In spite of their opposition, the PNM won 36 of the 56 seats nationally that were available for aldermen under proportional representation.
They contested all 14 regional corporations in Trinidad and got 180,000 votes. The UNC only contested eight corporations and got 122,000 votes, the ILP contested all 14 corporations and got just over 100,000 votes.
In many respects, recent opinion polling has shown that most of the 100,000 votes earned by the ILP in 2013 has returned to the People’s Partnership. That reality suggests that this election is turning into a two-entity race.
The People’s Partnership has been turned into a political entity that is based less on party identity than it is based on being a political force. The PNM have clearly identified this as they have attacked the campaign slogan of Kamla 2015 as being an insult to the UNC brand. Their argument is that the UNC is ashamed of their own party.
While PNM strategists are basing their advice on the model of the political party being identified as the vehicle of electoral politics, the People’s Partnership has moved in a different direction. They have become “the other force” and not the second or third force.
By defining a new space in the politics of the country, the suppression of political party identity in favour of coalition identity is the other force that continues to befuddle many who simply do not understand it. That misunderstanding is reflected in the comments of those who cannot understand how a leader can be ahead of their own party or partnership in opinion poll rankings.
For those who understand coalitions and coalition politics, that poses no problems. For those who are wedded to single-party lenses of analysis and nothing else, they cannot understand it and they may even regard it as “mumbo jumbo.”

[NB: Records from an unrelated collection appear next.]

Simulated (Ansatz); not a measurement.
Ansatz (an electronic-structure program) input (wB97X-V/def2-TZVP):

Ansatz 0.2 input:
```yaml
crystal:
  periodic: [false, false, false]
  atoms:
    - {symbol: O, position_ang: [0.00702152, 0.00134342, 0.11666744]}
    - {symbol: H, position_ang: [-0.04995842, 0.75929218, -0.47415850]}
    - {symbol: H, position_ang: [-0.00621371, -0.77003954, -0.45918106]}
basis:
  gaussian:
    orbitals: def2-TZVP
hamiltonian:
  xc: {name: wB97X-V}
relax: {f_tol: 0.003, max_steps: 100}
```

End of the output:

The reality is that something is happening in our politics that is challenging the traditional force that is based on single-party hegemony and dominance.
The Liberal Party of 1966, the ULF and DAC of 1976, the ONR/ULF/DAC split of 1981, the formation of the NAR in 1986, the NAR/UNC split of 1991, the post-election UNC/NAR coalition of 1995, and the UNC/COP split of 2007, all represent the existence of other forces that previously sought to challenge the PNM on their terms of reference that are based on the single-party model and the first past-the-post system. The pre-election People’s Partnership of 2010 changed that.
What has happened is that a force has emerged in our electoral politics that is not based on the single-party model, but rather on a coalition model under which the leaders engage in accommodative political behaviour to accomplish their goal of providing a model of political participation in which there are other parties alongside a dominant one in the coalition.
Each party retains their own identity and they are able to publicly disagree with one another while keeping their eyes on the sustenance of a power-sharing platform of electoral politics and governance.
In its early stages, it will come under pressure from those who still wish to advance the single political party method of electioneering and governance.
Many doubters are found in the PNM and also the ranks of the People’s Partnership, and they have tried to encourage leaders to go it alone based on the false belief that people will vote for them if they broke away.
The Third Force recognised that challenge almost as soon as they were formed.
Others are still dabbling with ideas of being relevant outside of either the People’s Partnership or the PNM. No political vehicle is perfect but, on September 7, the electorate have a choice of either the single-party model of the PNM or the coalition model of the People’s Partnership.
As the Debates Commission of the T&T Chamber of Industry and Commerce prepares for its first leaders’ debate this week without Prime Minister Kamla Persad-Bissessar and ILP Political Leader Jack Warner (who indicated his refusal very early), the commission issued a full-page advertisement last week defending itself against allegations of bias against the Prime Minister and unfairness towards her.
In their advertisement, the commission stated, inter alia, as follows:
“The commissioners are committed to political neutrality and are not aligned financially or otherwise to any political party or parties. The TTDC has worked relentlessly to ensure that the process we facilitate will allow all participants to get a fair hearing, as was evidenced in the three previous debates we held in which all major political parties participated.”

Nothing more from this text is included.